Leveraging on SQL Server metadata

,

I’m working on a project where I need to convert Firebird SQL code into T-SQL code.

No schema, just the modules. There are more than 1000 objects between stored procedures, views, triggers, user-defined data types, etc.

First – the pain…

While checking the Firebird reference manuals I saw a lot of different concepts (Selectable Stored Procedures – Yes you can do SELECT FROM StoredProcedure) and different functions names with different syntax compared to T-SQL.

With this in mind, can you imagine doing a code migration between two different SQL flavours that contains more than 60000 lines of code by hand? ??

and…the false alarm – My approach

When I started to think about the possible approaches to this huge amount of work I will have, one of the ideas (and actually the one I ended up doing) was write a find/replace function in PowerShell that can receive an hashtable with “pattern to search” and the “pattern to replace”.

Because the -replace method allows the use of regular expressions this become very powerful.

Don’t reinvent the wheel

I did a search and found a gist from Matthew Steeples that has a function to do a find/replace of a single string on a file using regular expressions.
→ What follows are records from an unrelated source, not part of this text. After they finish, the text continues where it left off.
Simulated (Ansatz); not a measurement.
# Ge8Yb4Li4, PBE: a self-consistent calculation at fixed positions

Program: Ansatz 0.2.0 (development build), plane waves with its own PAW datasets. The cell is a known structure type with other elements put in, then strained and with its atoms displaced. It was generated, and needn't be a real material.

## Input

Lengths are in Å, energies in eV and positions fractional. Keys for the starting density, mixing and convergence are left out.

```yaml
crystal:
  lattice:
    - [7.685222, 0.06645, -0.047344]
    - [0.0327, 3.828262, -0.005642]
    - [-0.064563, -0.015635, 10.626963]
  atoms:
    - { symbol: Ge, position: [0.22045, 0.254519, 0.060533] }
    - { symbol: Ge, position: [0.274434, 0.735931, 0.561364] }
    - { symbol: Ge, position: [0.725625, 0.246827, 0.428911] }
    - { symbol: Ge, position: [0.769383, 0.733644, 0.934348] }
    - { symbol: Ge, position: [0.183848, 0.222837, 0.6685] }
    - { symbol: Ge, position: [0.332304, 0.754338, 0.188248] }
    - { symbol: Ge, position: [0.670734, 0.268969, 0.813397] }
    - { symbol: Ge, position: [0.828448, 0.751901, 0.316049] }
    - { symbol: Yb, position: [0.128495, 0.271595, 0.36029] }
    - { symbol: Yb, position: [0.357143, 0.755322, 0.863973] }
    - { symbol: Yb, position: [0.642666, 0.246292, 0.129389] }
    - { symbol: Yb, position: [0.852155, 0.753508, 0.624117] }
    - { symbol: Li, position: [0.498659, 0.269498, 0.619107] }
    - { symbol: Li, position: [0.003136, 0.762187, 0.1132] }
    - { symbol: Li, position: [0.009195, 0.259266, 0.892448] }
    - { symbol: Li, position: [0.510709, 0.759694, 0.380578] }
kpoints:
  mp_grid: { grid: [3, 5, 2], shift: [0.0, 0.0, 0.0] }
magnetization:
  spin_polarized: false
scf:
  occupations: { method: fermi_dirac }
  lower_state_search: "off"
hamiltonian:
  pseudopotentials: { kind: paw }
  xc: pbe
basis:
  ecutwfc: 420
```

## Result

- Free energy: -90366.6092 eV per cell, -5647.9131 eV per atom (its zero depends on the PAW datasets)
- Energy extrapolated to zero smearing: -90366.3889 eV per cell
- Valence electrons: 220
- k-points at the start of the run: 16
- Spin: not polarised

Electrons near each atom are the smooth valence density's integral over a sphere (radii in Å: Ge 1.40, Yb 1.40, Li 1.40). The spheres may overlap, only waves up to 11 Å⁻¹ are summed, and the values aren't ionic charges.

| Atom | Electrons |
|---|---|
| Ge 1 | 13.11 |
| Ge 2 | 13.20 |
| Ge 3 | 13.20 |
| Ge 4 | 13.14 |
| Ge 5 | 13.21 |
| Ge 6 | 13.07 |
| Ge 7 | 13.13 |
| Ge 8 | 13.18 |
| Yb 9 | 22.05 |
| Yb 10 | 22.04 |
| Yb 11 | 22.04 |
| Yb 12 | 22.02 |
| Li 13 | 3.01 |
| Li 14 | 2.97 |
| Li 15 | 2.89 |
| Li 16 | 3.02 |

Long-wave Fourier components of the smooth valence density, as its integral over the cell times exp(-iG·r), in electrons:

I picked this script and I have adapted to my reality. This means, I have changed the code in order to:

  • Accept an ordered hashtable and this way do multiple changes.
  • Open the file and do all the changes before save it again.

You can find on my GitHub repository the Set-Expression PowerShell function I ended with.

Filling the hastable

To fill the hashtable I had to make a match between the two SQL flavours.

Just a couple of examples to ilustrate the differences:

Firebird has the similar function which translate to LIKE '%%' on T-SQL

Other example is the SUBSTRING function which has the following structure SUBSTRING([field] from [start_position] for [number of chars]) which, in order to translate for T-SQL, we just need to replace the “from” and “for” words by a comma (“,”).

Everything was going well, work was progressing at a good pace until…

The pain strikes back

These databases make a heavy use of triggers. The main use of it is to generate a new ID to a column based on a Firebird DOMAIN object (SEQUENCES in T-SQL) on BEFORE INSERT (INSTEAD OF in T-SQL) triggers.

Note: “But they can use IDENTITY columns…” – Exactly what I have proposed, and for some tables they have implemented but for the majority it wasn’t possible.

Firebird make this somehow easy. This is a code example from an Firebird trigger:

CREATE OR ALTER TRIGGER Customers_BI FOR Customers
ACTIVE BEFORE INSERT POSITION 0
as
begin
  if (new.id is null) then
    new.id = gen_id(gen_Customers_id,1);
end;

in T-SQL syntax, we need to set the whole INSERT statement with all columns from the INSERTED table. The equivalent code can be something like this:

CREATE TRIGGER dbo.Customers_BI
ON dbo.Customers
INSTEAD OF INSERT
AS
    BEGIN
          IF EXISTS
            (
                SELECT
                       1
                  FROM INSERTED
                 WHERE Inserted.ID IS NULL
            )
              BEGIN
                    INSERT INTO dbo.Customers (ID, <other columns>
                    SELECT 
                           NEXT VALUE FOR dbo.gen_Customers_id
                         , <other columns> 
                    FROM INSERTED;
             END
    END;

“so you need to replace 1 line with an INSERT statement with all columns from the table…”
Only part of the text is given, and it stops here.